At Austin’s American Grill a few years back, I had lunch with then CEO of Otter-Box, Bryan Thomas. During his tenure, he helped take Otter from a small start-up that made it possible for hardy Coloradoans to be serious extreme sportspeople, who are tech-sporting geeks too —- to a company that serves tablet and smartphone owners worldwide. Otter Products is now worth over a Billion USD, has multiple sites and over a 1000 employees. How did he do that? What was his vision? His particular obsessions, he told me, were customer service and culture. Service and Service – External Service (customers) and Internal Service (culture). That captures most everything doesn’t it? Strategy, communication, executive presence, fun, implementation, and emotional intelligence skills can all be understood as part of external and internal service.

So, what is required to support this focus on service?

After a time he asked me about what I do too. My response: When a leader is hitting on all cylinders, great at strategizing, organized, able to delegate, successfully managing life – at home and at work – gets things done, what’s the one thing that person still cannot do for Himself? Herself?

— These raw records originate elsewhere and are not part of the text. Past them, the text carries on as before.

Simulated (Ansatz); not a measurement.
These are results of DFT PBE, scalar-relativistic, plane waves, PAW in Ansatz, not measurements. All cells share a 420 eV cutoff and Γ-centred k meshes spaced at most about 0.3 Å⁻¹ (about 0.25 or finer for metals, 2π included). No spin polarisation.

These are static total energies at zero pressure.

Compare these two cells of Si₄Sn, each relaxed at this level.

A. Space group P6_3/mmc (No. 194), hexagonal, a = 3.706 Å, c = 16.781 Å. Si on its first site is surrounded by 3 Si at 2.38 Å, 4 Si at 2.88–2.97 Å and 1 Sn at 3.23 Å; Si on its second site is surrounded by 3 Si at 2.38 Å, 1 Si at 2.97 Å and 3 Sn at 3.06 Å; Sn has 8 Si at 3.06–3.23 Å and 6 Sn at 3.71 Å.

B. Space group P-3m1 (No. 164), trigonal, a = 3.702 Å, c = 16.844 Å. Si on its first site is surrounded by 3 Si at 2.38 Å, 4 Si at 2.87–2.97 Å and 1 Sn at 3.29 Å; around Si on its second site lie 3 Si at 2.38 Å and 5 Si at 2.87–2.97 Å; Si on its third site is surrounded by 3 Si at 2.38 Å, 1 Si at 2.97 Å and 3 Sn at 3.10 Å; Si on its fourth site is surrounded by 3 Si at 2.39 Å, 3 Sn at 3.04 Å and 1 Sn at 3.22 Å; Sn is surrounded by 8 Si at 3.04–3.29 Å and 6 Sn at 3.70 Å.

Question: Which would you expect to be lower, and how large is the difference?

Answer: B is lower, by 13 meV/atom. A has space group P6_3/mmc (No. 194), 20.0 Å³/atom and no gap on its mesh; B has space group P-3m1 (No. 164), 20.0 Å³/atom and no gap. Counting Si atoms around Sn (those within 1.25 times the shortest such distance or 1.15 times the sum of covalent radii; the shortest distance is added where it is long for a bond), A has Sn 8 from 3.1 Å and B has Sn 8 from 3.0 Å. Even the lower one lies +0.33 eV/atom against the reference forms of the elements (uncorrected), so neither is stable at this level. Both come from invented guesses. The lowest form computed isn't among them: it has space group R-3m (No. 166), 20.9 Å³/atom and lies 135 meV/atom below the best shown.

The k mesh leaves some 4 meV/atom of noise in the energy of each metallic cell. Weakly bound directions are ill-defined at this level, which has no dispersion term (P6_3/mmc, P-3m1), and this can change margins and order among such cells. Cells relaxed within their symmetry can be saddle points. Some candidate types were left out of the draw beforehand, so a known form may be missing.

Most leaders don’t consciously have an answer for that. The very most extraordinary leaders however, know this:

No matter what business skills and leadership maturity s/he has, one cannot effectively be one’s own Sounding Board. What does a sounding board do?

A wonderful piano player recently explained to me that if we placed two Steinway Grand Pianos side by side on a stage, one with a sounding board, one without…. the one with a sounding board will sound like angels crooning, spirit on the air, magical and musical. The one without a sounding board will sound dead.

Leaders are like that. The one with a confidential excellence coach will lead powerfully, getting more done, more quickly – with a team that achieves more, more quickly – and with greater joy.

The one who has a confidential thought partner, external to their business team, external even to their family, will soar. The one without will become part of the grey masses in time, their own light lost in the fog.

An exceptional leader I sat with over wine once explained that he would no more proceed in his executive and board roles without his confidential thought partner, than he would attend a board meeting without his pants. I asked him why? He said, “The one thing I can’t do for myself is be my own sounding board.” “Just being able to talk to my strategic advisor (executive coach) knowing that she won’t let me get away with staying in fear, hiding out, blame, or any other kind of victim space, holds me and my conversations with myself to a higher standard. I say the most insightful things when I speak with her. I see things in a new way. I create possibility – and then she knows I’ll go and execute. And I do.”

These wise words stuck with me. Even the best coaches I know have a coach. I do too. There’s a reason for that. As I thought about the wisdom of having someone who does not call me ‘boss’ be my sounding board, I thought about how this applies in parenting too. I have three teenage boys. They get the best advice from mentors outside the family. It doesn’t matter that those mentors say literally the same things I do – their voice isn’t my voice. I’m the mom. My voice can’t be heard the same way someone else’s voice can.

Huh.

Where do you need a sounding board in your life? Someone who doesn’t call you boss, or dad, or mom, — or even spouse?